5 Fascinating Facts about the King Kamehameha Statues
The stories behind the statues (yes, there are actually more than one) of the king who united all Hawaiʻi.

In Hawaiʻi, June 11 is a state holiday known as King Kamehameha Day, a celebration of the Islands’ most famous historical ruler.
King Kamehameha, also known as Kamehameha the Great, united the Hawaiian Islands in 1810, and according to Walter Murray Gibson, the prime minster of the Kingdom of Hawaiʻi appointed by King Kalākaua who pushed for the famous King Kamehameha monument in Honolulu, set the nation on a path of a “free and enlightened government” that “compared favorably with parliamentary proceedings” of comparable civilizations and governments.
On this day, grand flower lei are draped over this statue, entitled “The Conquerer,” and the four other Kamehameha statues located on Oʻahu, Hawaiʻi Island, Maui and in Washington D.C., including ceremonial parades and cultural observances.
Here are five cool facts about them:
1. The statue at Kamehameha’s birthplace in North Kohala on Hawaiʻi Island is the first one ever made, but was originally supposed to be installed in Honolulu.

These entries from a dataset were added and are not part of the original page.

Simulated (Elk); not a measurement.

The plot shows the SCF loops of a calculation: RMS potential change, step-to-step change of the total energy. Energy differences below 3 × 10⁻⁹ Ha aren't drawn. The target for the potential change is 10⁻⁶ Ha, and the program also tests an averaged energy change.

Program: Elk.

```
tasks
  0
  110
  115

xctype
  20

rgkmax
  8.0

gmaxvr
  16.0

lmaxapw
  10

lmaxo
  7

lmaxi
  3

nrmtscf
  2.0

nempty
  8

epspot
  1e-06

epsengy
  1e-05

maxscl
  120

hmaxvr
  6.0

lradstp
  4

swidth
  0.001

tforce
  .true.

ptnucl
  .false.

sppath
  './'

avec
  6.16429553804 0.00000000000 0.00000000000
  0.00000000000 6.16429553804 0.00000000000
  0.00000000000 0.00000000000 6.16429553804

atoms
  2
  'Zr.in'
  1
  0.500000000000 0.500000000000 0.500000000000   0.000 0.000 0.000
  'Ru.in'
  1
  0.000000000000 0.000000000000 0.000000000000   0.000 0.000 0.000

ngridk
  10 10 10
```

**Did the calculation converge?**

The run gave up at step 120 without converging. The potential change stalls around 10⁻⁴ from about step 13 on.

The statue located in Kapaʻau was first lost at sea after the ship delivering it to Hawaiʻi wrecked near the Falkland Islands and Cape Horn in 1883. When a second casting was ordered, the statue was eventually recovered by Falkland islanders leaving Hawaiʻi with two statues and brought to Waikīkī aboard a British ship—the rescued/original which one now stands in Kapaʻau, Kamehameha’s Kokoiki birthplace. The re-made replica statue is the one erected in front of Aliʻiōlani Hale in Honolulu, across ʻIolani Palace.
2. The Kamehameha statue at Grand Wailea on Maui is said to be the most accurate representation of Kamehameha the Great.

Compared to the other Kamehameha statues that were made, this version made in 1990 by Hawaiian artist Herb Kawainui Kane is believed to be the most lifelike, incorporating historical documentation and Polynesian features into the sculpture’s facial features. In the late 19th century, the Kamehameha statue currently standing in Honolulu was commissioned by the Kingdom of Hawaiʻi using an American sculptor named Thomas Ridgeway Gould who was living and studying Italian-Roman art at the time in Florence, Italy. He was originally instructed to use a watercolor portrait of Kamehameha by Russian expedition artist Louis Choris as reference. The image is famous for being part of the only known series of portraits of Kamehameha who sat for the artist in 1816, just three years before his death. However, the monument committee, Gibson, specifically, was unhappy with the preliminary rendering and directed Gould to produce a model of Kamehameha at his peak physical stature—Kamehameha as he would have looked at 40 years old. As a result, some of the more European influences surrounding Gould in Italy trickled their way into the final product including in the manifestation of the sandals worn in the statue which in size and scale appeared more Roman in likeness than Hawaiian.
3. The statue’s kāʻei (feather sash) wrapped around Kamehameha’s waist and draped over his left shoulder is a rare type of Hawaiian feather work, by which only three complete examples are known in Hawaiʻi.

The techniques observed to fashion the kāʻei are believed to predate that of the earliest feather cloaks found in Hawaiian collections. It’s suggested that inclusion of the iconographic element commanding the center of the statue worn over a malo (loincloth) is figurative and representational of Kamehameha’s sacred lineage. The kāʻei incorporated into the statue was inherited by Kalākaua in 1877 and according to the Hawaiian National Museum was a sash supposedly inherited by Kamehameha generations after Umi, the ruling aliʻi of Hawaiʻi Island who nearly united all of that island, used it to prove his chiefly status inherited by his father, high chief Liloa, whose line is traced back to the Hawaiian creation myth.
4. The Kamehameha statue at Hilo Bay was intended set to be located on the north shore of Kauaʻi, but was met with opposition.

Because Kamehameha never conquered Kauaʻi (Kaumualiʻi, the king of Kauaʻi, peacefully surrendered to Kamehameha to prevent inevitable invasions of his island), the Princeville Corporation who commissioned the statue for their resort decided to donate it to downtown Hilo, which was a major political hub for Kamehameha.
5. The Kamehameha statue at the U.S. Capitol Visitor Center is molded after the Honolulu statue and the lei that adorn it on Kamehameha Day are flown in from Hawaiʻi.

Nothing replaces the experience of visiting the Oʻahu statue in its royal location, but if you can’t make it to the Islands and are in Washington D.C., a Kamehameha statue was gifted to the National Statuary Hall collection in 1969. It’s currently located in the Emancipation Hall in the Capitol Visitor Center. As it is celebrated across the Islands, on June 11, Kamehameha Day, the mainland statue is draped with lei and flowers and hula performances.